While you can have a successful career with Coherence just being a get/set man, its true power is realized when you leverage the full scale of the cluster as a whole and exploit its distributed processing capabilities.
For the use cases I’ve implemented, the features I used most frequently and have gone head-to-head with incumbents are as follows:
- InvocationService - I have to admit that I took this for granted up until I went against IBM’s eXtreme Scale. Most organizations want to preload/warm the cache and the InvocationService allows you to issue commands to each member in a distributed manner. Parallelizing this activity gains economies of scale since the load time and rebalancing can be kept to a minimum. Said another way, a million rows can be loaded in the time it takes to load 100,000 if you have 10 storage enabled members. Each member is issued a command which details what rows it is responsible for loading. Coherence provides a number of the libraries required to handle this including ‘retry’ functionality hooks and abstracts all the threading/concurrency logic which would be a nightmare to sort out; as IBM learned on this project. This is in direct contrast to extremeScale’s capability - which relied on leveraging Java’s Executor classes. Basically, they had to roll their own distributed processing engine while on-site.
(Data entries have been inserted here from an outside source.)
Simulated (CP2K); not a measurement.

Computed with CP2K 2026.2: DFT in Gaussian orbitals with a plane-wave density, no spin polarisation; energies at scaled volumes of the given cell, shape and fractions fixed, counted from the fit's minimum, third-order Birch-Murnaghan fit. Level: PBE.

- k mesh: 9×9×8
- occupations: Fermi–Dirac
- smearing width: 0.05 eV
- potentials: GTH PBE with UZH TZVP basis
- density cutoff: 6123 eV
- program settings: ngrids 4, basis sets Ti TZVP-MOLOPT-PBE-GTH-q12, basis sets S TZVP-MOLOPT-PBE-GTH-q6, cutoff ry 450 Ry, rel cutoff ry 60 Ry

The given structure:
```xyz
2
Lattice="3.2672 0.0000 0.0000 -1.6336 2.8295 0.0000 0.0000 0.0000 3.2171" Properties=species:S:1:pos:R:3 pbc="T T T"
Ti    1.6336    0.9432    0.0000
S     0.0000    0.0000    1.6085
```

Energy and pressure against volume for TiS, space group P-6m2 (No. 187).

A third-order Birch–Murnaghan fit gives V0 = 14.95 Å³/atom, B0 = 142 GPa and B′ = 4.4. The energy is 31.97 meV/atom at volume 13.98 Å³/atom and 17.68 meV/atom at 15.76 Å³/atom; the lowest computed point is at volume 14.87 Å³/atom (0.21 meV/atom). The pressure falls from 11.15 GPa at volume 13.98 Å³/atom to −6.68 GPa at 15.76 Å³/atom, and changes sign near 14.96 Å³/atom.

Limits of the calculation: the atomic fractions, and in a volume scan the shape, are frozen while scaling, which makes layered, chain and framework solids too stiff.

- Filter, Aggregators and EntryProcessors - Before MapReduce & Hadoop came on the scene in such force Coherence had equivalent functionality that was much easier to use. Filters provide the ability to use conditional boolean logic against your data Out-Of-the-Box. Many fail to realize how powerful this is. In the bake off extremeScale had nothing close to this and therefore had to code it. The requirement was to port a StoredProcedure’s logic, which took 30+ secs to run, into something the grid can run. The implementation was based on an EntryProcessor that leveraged Filters and Aggregators. While I would love to say it was strategic coding ability, it wasn’t - I merely used OOB tools. The end result was that the EntryProcessor, running a complex workflow, was a magnitude faster than IBM’s get() call.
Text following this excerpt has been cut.